I guess my concern is more that you, @ShaneStanley, will feel that your library’s naming conventions are being too closely mimicked. I’m less convinced that it will be a problem for typical scripters but if you are personally annoyed by the similarities I’m more inclined to change it.

Personally doesn’t really come into it – although if you matched the commands and supported the same parameters, I’d be delighted.

If you decide to stick with what you have, I’ll just change my terminology. I’m almost certain a mix will generate support requests I can live without.

Thanks, let me reflect on it a bit and think if there are any obvious other choices I could use to avoid the conflict. I ended up going with some different parameters in part because I wanted to keep things simpler in some ways. But I’m glad I shared this semi-publicly here to get the feedback before shipping the final release. It’ll definitely be easier to tweak now than later!

What if you added the letter “p” to each command? Like this:

“regexp search”, “regexp replace” and “regexp split”

Stan C,

It sure would make it unique, but I guess i’m a little fussy and like the scripting terms to be more easily pronouncable. Regex is just a nice abbreviation that rolls off the tongue, IMO!

I might actually be open to changing the names of the commands to remove “regex” and just allude to the goal without specifying that it’s regex. For example “search text”, “replace text” and “split text”. I suppose this might be nice too if there was ever any interest in supporting non-regex variations with the same interface.

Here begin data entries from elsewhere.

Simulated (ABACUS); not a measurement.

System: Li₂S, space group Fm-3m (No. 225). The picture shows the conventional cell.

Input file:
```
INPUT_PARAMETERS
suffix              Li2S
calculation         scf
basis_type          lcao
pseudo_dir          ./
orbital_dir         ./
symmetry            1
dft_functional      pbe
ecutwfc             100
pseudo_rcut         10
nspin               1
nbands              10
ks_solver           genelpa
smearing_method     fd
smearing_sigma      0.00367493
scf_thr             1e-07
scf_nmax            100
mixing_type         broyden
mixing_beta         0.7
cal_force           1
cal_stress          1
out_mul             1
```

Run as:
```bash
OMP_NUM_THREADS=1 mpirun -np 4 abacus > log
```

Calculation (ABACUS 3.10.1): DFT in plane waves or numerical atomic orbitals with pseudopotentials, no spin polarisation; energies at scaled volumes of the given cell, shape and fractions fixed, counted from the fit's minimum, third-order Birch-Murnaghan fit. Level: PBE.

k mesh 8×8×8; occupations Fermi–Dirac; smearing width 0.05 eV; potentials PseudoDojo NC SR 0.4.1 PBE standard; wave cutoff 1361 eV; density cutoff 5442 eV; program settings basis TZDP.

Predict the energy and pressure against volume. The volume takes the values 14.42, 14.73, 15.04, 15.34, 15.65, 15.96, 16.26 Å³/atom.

I’m kind of a noob with Regex, but I got a very simple search to work…the only thing is I am having trouble figuring out how to reference the captured groups if you want to use those in your script later. Inserting “captured groups” into the statement just doesn’t seem to work - it won’t compile. Without ‘captured groups’ it compiles but errors. See below. I’m sure it is something simple, just eludes me at the moment. :man_shrugging:

use AppleScript version "2.4" -- Yosemite (10.10) or later
use scripting additions

set myText to " how number extraction works and whether it can sneak a phone number out of a bunch of text like thisTHis is a test to see how number extraction works and whether it can sne text like thisTHis is a test to see how number extraction works and whether it can sneak a phone number out of a bunch of text like thisTHis is a test to see how number extraction works and whether it can sneak a phone number out of a bunch of text like thisTHis is a test to see how number extraction works and whether it can sneak a phone number out of a bunch 717-171-7272 of text like thisTHis is a test to see how number extraction works and whether it can sneak a phone number out of a bunch of text like thisTHis is a test to see how number extraction works and whether i"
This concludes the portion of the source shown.